September 3, 2014
Former US diplomats challenge Mamet pick
Opposition to the White House’s pick for the next ambassador to Argentina gained traction yesterday as 15 former presidents of the American Foreign Service Association (AFSA) sent a strongly-worded letter to the Senate leadership that could jeopardize the confirmation process for Noah Mamet, the current nominee to be President Barack Obama’s representative in Buenos Aires. Simultaneously, AFSA is pushing for the State Department to release the details of the rationale for his nomination.
Referring to ambassadorial nominees Noah Mamet (Argentina), Colleen Bell (Hungary) and George Tsunis (Norway), the letter was addressed to senators such as Senate Majority Leader Harry Reid (D-Nevada), Minority Leader Mitch McConnell (R-Kentucky) and members of the Senate Committee on Foreign Relations such as its Chairman Robert Menéndez (D-New Jersey), and the ranking member Bob Corker (R-Tennessee) and bluntly states:
“As former presidents of the American Foreign Service Association, the professional association and trade union of career members of the Foreign Service, we urge you to oppose granting Senate consent to these three candidates. Although we have no reason to doubt that the nominees are conscientious and worthy Americans, the fact that they appear to have been chosen on the basis of their service in raising money for electoral campaigns, with minimal demonstrated qualifications for their posts, has subjected them to widespread public ridicule, not only in the US but also abroad. As a result, their effectiveness as US representatives in their host countries would be severely impaired from the start. Their nominations also convey a disrespectful message, that relations with the host country are not significant enough to demand a chief of mission with relevant expertise.”

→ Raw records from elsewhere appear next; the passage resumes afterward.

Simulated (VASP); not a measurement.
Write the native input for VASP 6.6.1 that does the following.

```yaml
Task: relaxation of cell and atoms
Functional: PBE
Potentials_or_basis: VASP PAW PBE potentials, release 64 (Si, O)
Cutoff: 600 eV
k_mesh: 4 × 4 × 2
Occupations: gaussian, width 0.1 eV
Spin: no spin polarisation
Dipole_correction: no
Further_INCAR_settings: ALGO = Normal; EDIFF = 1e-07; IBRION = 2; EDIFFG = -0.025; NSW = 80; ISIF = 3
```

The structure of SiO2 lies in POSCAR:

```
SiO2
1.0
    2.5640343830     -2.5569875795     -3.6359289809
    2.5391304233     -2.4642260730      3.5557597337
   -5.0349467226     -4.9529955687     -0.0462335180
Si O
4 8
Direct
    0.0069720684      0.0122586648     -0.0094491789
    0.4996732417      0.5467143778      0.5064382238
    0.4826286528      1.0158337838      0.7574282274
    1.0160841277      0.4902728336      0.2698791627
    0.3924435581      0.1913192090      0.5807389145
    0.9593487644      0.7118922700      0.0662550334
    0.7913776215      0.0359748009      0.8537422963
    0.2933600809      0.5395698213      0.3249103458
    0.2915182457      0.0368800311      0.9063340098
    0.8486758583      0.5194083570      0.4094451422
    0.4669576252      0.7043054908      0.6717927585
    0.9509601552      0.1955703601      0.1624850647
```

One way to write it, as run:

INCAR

The letter, the first of its kind, sets a new historical precedent and brings President Obama’s policy on ambassadorial designations under fresh scrutiny. For example, Colleen Bell, tapped to be next US ambassador in Budapest, is best known for her acumen producing soap operas. Should the Ukrainian crisis worsen, Hungary would most certainly be involved in the ensuing complex regional dance.
A Herald source has also confirmed that the AFSA is currently drafting another letter to the Senate expressing its concern about the increasing presence of “bundlers” within the foreign service. “Bundlers” generate funds for political parties to finance electoral campaigns and are later returned the favour with diplomatic posts around the world.
Yesterday’s missive to the Senate is in addition to the threats issued this week by the AFSA Governing Board to file a lawsuit against the US State Department for failing to disclose its internal “certificates of demonstrated competence” issued for the three ambassadorial nominees who have been most heavily questioned. These certificates are normally issued for all ambassadorial nominees — be they political or career — and contain the rationale for how the candidates meet the legal requirements to hold an ambassadorial post.
Mamet under the spotlight
Noah Mamet’s nomination to succeed former Ambassador Vilma Martínez has been problematic as he is widely seen to be a political appointee being compensated for his funding contributions to Obama’s re-election bid.
Marginally over half of Obama’s ambassadors in his second presidential term have been political nominations, and an AFSA source told the Herald that “there is concern among experienced diplomatic observers that Mamet’s first time at bat was a complete strike-out.”
Mamet stumbled through a hearing before the Senate Committee on Foreign Relations wherein he recognized his limited Spanish, that he had never been to Argentina and struggled to answer simple questions about the nature of US-Argentine diplomatic and economic relations. Upper estimates suggest that Mamet raised over US$2 million in support of Obama’s re-election bid and has a background in political consultancy, but not in diplomacy.
In a letter to the Editor published in the Washington Post on February 17, former US Ambassador to Argentina Vilma Martínez, herself a political appointee, wrote: “Mr. Mamet’s political, government and business experience is a strong asset; in fact, with an election heating up amid economic challenges, his experience is ideal for this position.”
Martínez’s support for Mamet is noteworthy in that one of her directives to her staff was that official business with their Argentine counterparts be conducted in Spanish, a task would-be Ambassador Mamet would not be able to accomplish.
Legal battle on the cards
AFSA first requested the certificates of demonstrated competence in July of 2013 under the Freedom of Information Act without any success thus far.
While AFSA has not yet questioned the competence of the three candidates, it has been active in its campaign to obtain information from the State Department before making a public comment. The threat to issue a lawsuit against the State Department promises to bring more attention to the quality of the candidates and begs the question as to why the State Department has failed to release the certificates so far.
The requirements to serve as an ambassador within the US foreign service, as specified by Section 304 of the Foreign Service Act, include a demonstrated competence to perform the duties of a chief of mission, which include a useful knowledge in the language of the host nation and knowledge of its history, culture and institutions.
The same act also stipulates that although non-career diplomats may be considered for appointments, political contributions should not be a deciding factor in the nomination process.
Confirmations on the backburner
The letter to the Senate, the congressional body responsible for the confirmation process, comes at a time when the US Senate Committee on Foreign Relations has been focusing on developments in the Middle East and Crimea.
In the interim, the confirmation processes have stalled and a vote on Mamet’s confirmation by the Committee on Foreign Relations has not been tabled. Should the Senate take into consideration the former AFSA presidents’ concerns, greater attention will be paid to the State Department’s failure to issue the certificates, leading to political pressure for it to do so and even greater scrutiny on Obama’s choices.